Apr 26, 2016

In Defense of Talking to Yourself

By Mary J. Moerbe

People value speaking. It is a favored form of communication that can be sensitive, timely, and beautiful. Speaking well is praised so highly that it can qualify as a job requirement! Even for those who might stumble over words on occasion—myself included—it can be a small offering of our presence when others suffer. Not all speech, however, is so praised. Speaking to oneself is more likely to elicit a raised eyebrow than a nod of approval, but perhaps it, too, has a place.

There is more historical precedence for talking to yourself, even with full voice, than you may realize. The ancient Greeks and Romans who sought wisdom read out loud to themselves. And although their practice of doing so certainly offered subject matter to others around them, those men were primarily doing it for themselves to help them grapple with the material in a holistic, rather than silently mental, way.

For those more curious or influenced by biblical accounts and trends among Israel, there is Hannah’s prayer. Deeply distressed by her barrenness and grief from Peninnah (her husband’s other wife), she turned to God in prayer and received a quite shocking response from Eli, the priest, who was visiting. It was so unusual to speak “in [your] heart” (1 Samuel 1:13) rather than aloud, Eli took Hannah to be drunk!

Moving her lips while thinking her thoughts, perhaps mumbling her prayer softly, stood in direct contrast with common practice of the time. In ancient cultures, including Israel, Greece, and Rome, reading, praise, and prayer were always aloud.

We needn’t go so far as to say the Ancients had an ideal system. Eventually the times caught up with them and it became socially necessary to have reading rooms: rooms where one could read aloud without disturbing others. However, we can still consider what changes may have crept in from the change of practices. How might reading aloud impact our reading selections? Education? How might praying full-voiced affect us and those around us? Would reading Scripture be different?

Talking to yourself, it seems, has more complicated ramifications than those with raised eyebrows might have considered. If talking to yourself serves your neighbor, intentionally or otherwise, it is a vocational activity.

I would argue that any time your lips are wrestling with your brain for the good of your neighbor, such speech falls within vocational service. What if you break the silence to try to shift focus back to a task? That serves your neighbor. What if you repeat that grocery list or a planned order of errands until someone looks at you funny? You are still using your God-given voice to serve your neighbor well within the parameters God has given us.

Now imagine, if you will, two figures, one on each shoulder: one speaks for good, the other for ill. As Lutherans, we know that there really are two words out there: truth and lying distortion, God’s and the devil’s. Both clatter around our thoughts and days, hovering just within our ears, affecting us powerfully every day.
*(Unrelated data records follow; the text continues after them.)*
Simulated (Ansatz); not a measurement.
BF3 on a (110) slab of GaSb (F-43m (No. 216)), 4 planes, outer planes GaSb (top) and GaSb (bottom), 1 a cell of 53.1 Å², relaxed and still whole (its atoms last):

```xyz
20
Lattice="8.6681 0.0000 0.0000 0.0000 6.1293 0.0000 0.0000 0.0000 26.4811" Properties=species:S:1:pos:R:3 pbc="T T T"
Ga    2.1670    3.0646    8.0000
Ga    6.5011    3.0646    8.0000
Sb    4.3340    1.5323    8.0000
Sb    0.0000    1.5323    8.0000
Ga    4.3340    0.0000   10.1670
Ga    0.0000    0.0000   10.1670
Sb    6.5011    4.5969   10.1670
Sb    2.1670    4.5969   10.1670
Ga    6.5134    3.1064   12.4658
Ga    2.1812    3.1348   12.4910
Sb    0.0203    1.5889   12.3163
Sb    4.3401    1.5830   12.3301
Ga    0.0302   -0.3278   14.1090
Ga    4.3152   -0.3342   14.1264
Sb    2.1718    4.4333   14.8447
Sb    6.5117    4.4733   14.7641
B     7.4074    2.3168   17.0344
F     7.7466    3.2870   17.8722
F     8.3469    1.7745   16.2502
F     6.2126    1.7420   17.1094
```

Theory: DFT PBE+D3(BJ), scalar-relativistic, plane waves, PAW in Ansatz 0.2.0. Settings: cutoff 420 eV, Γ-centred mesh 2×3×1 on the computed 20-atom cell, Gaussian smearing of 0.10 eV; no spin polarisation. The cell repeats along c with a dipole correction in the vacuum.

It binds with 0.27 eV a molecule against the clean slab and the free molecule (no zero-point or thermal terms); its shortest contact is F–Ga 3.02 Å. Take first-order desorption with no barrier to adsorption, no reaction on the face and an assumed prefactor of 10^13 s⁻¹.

In particular, the devil aims my focus onto reflections of myself, my work, my abilities, and all my weaknesses thereof. While he is pleased to lie about God, he delights to accuse me based entirely on myself.

One error in particular that so many of us make is to cut ourselves apart through our silent thoughts and fears. If only it were always God’s Law, cutting through to reveal truth. Many of my own self-directed judgments reek more of the lies of the devil. Here, too, speaking aloud can serve a child of God.

When my mind speaks the devil’s words, there is still the mind and words of Christ. Whether I’m with others or alone, I can try to use my mouth to speak a better word, countering evil with the good. Said simply, speaking to yourself out loud can function within your vocation to be a baptized child of God!

The Ancients knew that speech had power, even when they spoke to themselves. We similarly find that repeating facts, figures, and lists helps us to remember them. When we use our ears as well as our lips, we may be better positioned to catch an error either in style or substance.

Speaking with oneself out loud can certainly serve our neighbor, but it is also often  part of our efforts and struggles to live the vocations given to us by our Lord. Yes, sometimes we need to speak the Law to ourselves, but we can also, more generally, speak the truth to fight against the distortions.

“[T]he tongue is a small member, yet it boasts of great things” (James 3:5a). I want to discipline tongue toward good and useful service!

May God renew within me the mind of Christ! And, as I live in the daily cycles of repentance and forgiveness, may my speaking out loud bear testimony to myself and others that the Holy Spirit battles my temptations and the lies within and around me.

Think about it. Talk about it. What’s to stop you? Reset the parameters of your self-consciousness and see whether talking to yourself a bit proves helpful. Try praying, reading, and rehearsing aloud. Mutter in the grocery aisle. Or, encourage yourself—and unintentionally others—toward godly perspective and the neighbors God calls you to serve.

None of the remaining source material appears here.